The plan shows a typical Roman house (domus) in ancient Rome. Obviously, the number of rooms and the structure changed, depending on the times and wealth of the host; nevertheless, the layout and location of the rooms in the house were basically similar.

Roman house plan.
Graphics: PureCore / Creative Commons Attribution-Share Alike 3.0 Unported

Entrance doors and tabernae (shops)

The entrance door to the house (ostium) was usually double-leaf and opened inwards; There was also a knocker on the door. In addition to the main entrance in the house, there was an additional door (posticum), which served slaves and domestic help. Sometimes the master of the house used them, wanting to go for a walk, without risking surveillance by other household members.

In front of the house, there could also be shops (tabernae) that were leased to other citizens. The entrances to them were from the street.

Vestibule – vestibule

The visitor entering the house first crossed the vestibule (vestibulum), today’s vestibule. Sometimes, on the floor of the vestibule, the host greeted the guest with an additional warning “beware of the dog” (cave canem), or he announced his joy to visit his house with the words “be well” (salve). Everything was naturally made with small pebbles in the form of mosaics.

Atrium – representative room

The corridor led directly to the atrium, representative room and waiting room for guests. It derives its name from the word – ater, meaning “black”, which was due to the smoky walls; the blackness came from the hearths in the altars placed in this room. In the atrium, there was a sanctuary for the Lares (lararium), a bust of the master of the house, as well as ancestral masks (imagines maiorum). All these elements were aimed at showing the host and his family in the best light.

The central place in the atrium was occupied by an impluvium, a shallow depression in the floor filled with water. A roof rose above the atrium, in the middle of which there was an opening (compluvium), through which rainwater ran directly to the impluvium. This water was then channeled into an underground cistern, where it was collected for home use.

Tablinum – office

Directly behind the atrium was the tablinum. Initially, this room was a matrimonial bedroom. Later, the room was transformed into the master’s workplace and office. In front of the tablinum there was a chest in which the host kept his savings. In addition, it served as a transition from the atrium to the peristylium. From the atrium, the tablinum was separated by a curtain, while from the peristylium, a wooden screen or a wide door.
Over time, one of the functions of tablinum, the room connecting the atrium with the peristylium, was taken over by a small andron passage.

Cubilculum – bedrooms

Around the atrium, there were bedrooms (cubiculum) with beds (lectus or cubile). The wealthier ones had a small hall where a personal servant (procoeton) slept. The standard equipment of the bedroom was also a money box (arca) and a chair for guests. Romans avoided cluttering up the house and valued space; the decorations were mosaics and frescoes.
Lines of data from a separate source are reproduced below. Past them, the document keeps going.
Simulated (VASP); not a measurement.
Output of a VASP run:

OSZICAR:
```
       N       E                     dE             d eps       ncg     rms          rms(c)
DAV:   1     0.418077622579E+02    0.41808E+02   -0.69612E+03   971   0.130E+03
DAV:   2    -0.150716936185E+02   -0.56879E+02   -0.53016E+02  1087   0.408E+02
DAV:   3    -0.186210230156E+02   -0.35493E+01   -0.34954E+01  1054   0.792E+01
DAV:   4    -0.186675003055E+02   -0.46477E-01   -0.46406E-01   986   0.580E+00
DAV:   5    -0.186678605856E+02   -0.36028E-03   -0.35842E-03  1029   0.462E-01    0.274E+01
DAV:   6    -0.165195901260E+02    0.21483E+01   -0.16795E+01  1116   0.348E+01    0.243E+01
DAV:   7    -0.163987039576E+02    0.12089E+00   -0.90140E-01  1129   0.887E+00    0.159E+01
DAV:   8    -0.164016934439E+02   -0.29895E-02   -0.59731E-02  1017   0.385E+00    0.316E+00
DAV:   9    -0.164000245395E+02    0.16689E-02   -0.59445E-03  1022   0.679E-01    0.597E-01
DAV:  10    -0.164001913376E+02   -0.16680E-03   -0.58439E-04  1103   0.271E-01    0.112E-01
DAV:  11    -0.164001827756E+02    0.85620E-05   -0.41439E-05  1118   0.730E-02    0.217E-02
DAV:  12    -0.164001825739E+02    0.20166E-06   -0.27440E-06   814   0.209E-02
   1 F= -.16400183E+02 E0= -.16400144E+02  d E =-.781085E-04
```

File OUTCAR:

At the end of the atrium, there were alae. They were open rooms, placed on either side. Their use is largely unknown today; perhaps they were in the form of a warehouse or storage room.

Triclinium – dining room

Next to the tablinum, there was a dining room (triclinium), literally “a room with three couches”. The name comes from the fact that in this room there were the abovementioned beds, on which the guests ate meals in a lying position. In Rome, the Greek and Etruscan custom was adopted to eat meals lying down on a bed in the shape of the letter U (wedge).

During the feast, slaves from the kitchen (culina) brought their meals. It was placed as far away from triclinium as it was assumed that people eating meals should not be distracted by smells coming from the place where they were prepared.

Hortus / peristyle – garden

Through the tablinum, one went to the garden (hortus), which was the least public part of the house. The wealthy senators wanted to expand their estates. The goal was achieved by adding a peristyle (peristylium). A small narrow corridor (fauces) led from the atrium to the garden.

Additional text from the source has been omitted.